Why schools must stop chasing shortcuts

By Shavar Jeffries

Fatima Minor has been teaching for more than 20 years, but when she started a new job at KIPP University Park Elementary in Stockton, California, she told her principal that she wanted to learn everything there is to know about reading instruction.

She records herself teaching, seeks extra observations, and when something isn’t working, treats it like a puzzle. Her kindergarteners have absorbed that ethic, practicing letter sounds and blends, celebrating when they hit goals, and pushing to go further.

For two straight years, 100% of Minor’s students finished the year reading at or above grade-level benchmarks, well ahead of last year’s 67% national rate. Those results reflect deliberate decisions about instruction and culture that lead to stronger student outcomes.

And behind those decisions is an obvious truth: learning requires hard work—hard work from students who grapple with complex texts and challenging problems; hard work from educators who plan, teach, and refine their craft; and hard work from leaders who foster high expectations and the conditions to reach them.

Unfortunately, education is being pulled in the opposite direction. Over the past decade, technology has surged, promising to accelerate learning, but something isn’t adding up.

The latest national Education Scorecard shows students performing worse than a decade ago in much of the country, with reading scores down in 83% of districts and math scores down in 70%. Recent NAEP results are more mixed, but still sobering: progress is uneven, and achievement remains far too low.
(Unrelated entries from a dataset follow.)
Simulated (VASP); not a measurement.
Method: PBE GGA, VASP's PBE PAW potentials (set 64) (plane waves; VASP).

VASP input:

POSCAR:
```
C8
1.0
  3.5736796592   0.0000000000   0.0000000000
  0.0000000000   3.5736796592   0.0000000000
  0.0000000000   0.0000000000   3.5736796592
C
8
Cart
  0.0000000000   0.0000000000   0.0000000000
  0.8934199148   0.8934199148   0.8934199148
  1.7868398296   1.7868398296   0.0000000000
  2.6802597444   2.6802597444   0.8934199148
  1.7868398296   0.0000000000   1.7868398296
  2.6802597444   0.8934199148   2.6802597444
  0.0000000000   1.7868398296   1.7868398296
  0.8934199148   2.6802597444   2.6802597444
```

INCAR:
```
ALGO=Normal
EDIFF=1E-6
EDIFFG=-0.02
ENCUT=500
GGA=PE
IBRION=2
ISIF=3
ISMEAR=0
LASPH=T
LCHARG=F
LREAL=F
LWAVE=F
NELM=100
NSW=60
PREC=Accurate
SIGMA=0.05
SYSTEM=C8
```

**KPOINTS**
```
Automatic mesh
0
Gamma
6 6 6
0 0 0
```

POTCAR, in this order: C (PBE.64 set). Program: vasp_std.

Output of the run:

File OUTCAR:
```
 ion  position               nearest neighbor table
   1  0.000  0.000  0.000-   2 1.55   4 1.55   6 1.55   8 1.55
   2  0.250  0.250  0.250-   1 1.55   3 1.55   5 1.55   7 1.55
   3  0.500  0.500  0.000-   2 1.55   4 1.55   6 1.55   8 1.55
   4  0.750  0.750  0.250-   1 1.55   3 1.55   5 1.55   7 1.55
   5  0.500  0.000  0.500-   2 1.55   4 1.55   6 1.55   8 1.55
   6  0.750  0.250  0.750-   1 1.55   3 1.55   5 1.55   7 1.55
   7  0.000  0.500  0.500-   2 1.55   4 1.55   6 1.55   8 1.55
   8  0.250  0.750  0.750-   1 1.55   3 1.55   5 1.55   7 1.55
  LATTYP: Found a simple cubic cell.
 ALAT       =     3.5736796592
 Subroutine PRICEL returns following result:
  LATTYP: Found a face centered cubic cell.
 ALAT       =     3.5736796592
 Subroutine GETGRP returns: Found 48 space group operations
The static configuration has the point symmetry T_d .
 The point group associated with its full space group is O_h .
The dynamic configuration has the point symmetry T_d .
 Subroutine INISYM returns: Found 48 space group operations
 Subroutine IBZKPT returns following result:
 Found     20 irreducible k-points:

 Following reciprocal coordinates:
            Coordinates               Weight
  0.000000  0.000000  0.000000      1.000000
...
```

It doesn’t have to be this way. From the mid-1990s to the mid-2010s, achievement grew steadily, graduation rates rose, and college attainment increased, with the greatest gains among students who had historically been left behind.

Those earlier gains, and the progress still happening in schools that held the line, reflect a commitment to high standards, research-backed instruction, pairing rigorous expectations with genuine support, and accountability for results.